Friday, June 16, 2006

British TV

Now that 24 and Lost are on vacation, my viewing lineup seems more British than ever. Christine and I have always enjoyed British mystery telefilms. They are often more novelistic than American mysteries. She's reading her way through the Poirot novels this summer, so when she finishes a volume we watch for the TV version to air.

But this summer, even with probably more good shows on American television than ever --because average doesn't draw a thimble full of audience--programming from across the pond is drawing me in more and more.

Midsommer Murders
It's the best, pushing 10 years of two-hour installments. At its most average it's superior. At it's best it's intricate, clever and enthralling. Inspector Barnaby--played by John Nettles, who brought British television into the modern era with the detective drama Bergerac--solves murders in quiet little villages prone to agrarian festivals and dark secrets. I agree with TV Guide's jeer to A&E for dumping it to The Biography Channel. It deserves better placement and a bigger U.S. audience. Of course, it's on DVD. Check out installments "Dead Man's 11," "Ghosts of Christmas Past" and "Hidden Depths" as some of the best of the best. It's on Sundays.

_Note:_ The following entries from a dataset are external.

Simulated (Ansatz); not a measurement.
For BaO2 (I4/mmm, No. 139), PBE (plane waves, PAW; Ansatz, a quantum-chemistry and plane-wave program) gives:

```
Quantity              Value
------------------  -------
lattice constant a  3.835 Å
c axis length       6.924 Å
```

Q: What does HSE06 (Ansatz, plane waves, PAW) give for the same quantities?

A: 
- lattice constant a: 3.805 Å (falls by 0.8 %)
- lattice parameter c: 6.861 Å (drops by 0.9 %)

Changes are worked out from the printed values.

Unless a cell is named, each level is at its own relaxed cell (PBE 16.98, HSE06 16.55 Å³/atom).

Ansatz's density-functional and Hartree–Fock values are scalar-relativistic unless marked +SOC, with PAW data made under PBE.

BBC America has at lost brought this British Buffy to our shores. Set in a boarding school that's darker than Hogwarts or perhaps the Hell Mouth, it's paced a little more leisurely than Buffy but with an engaging style that eventually draws you into its mix of ancient evil and modern adolescent infighting. Oh, and there's a lesbian ghost.

As devishly clever a series as you'll find anywhere. Robert Vaughn is the American mentor to a group of Brit con artists. It's fast-paced, and each episode unfolds like The Sting with elaborate setups, twists and slight of hand. Remind me to tell you about the time I interviewed Vaughn, but in the meantime, watch this on AMC. Really. Make time.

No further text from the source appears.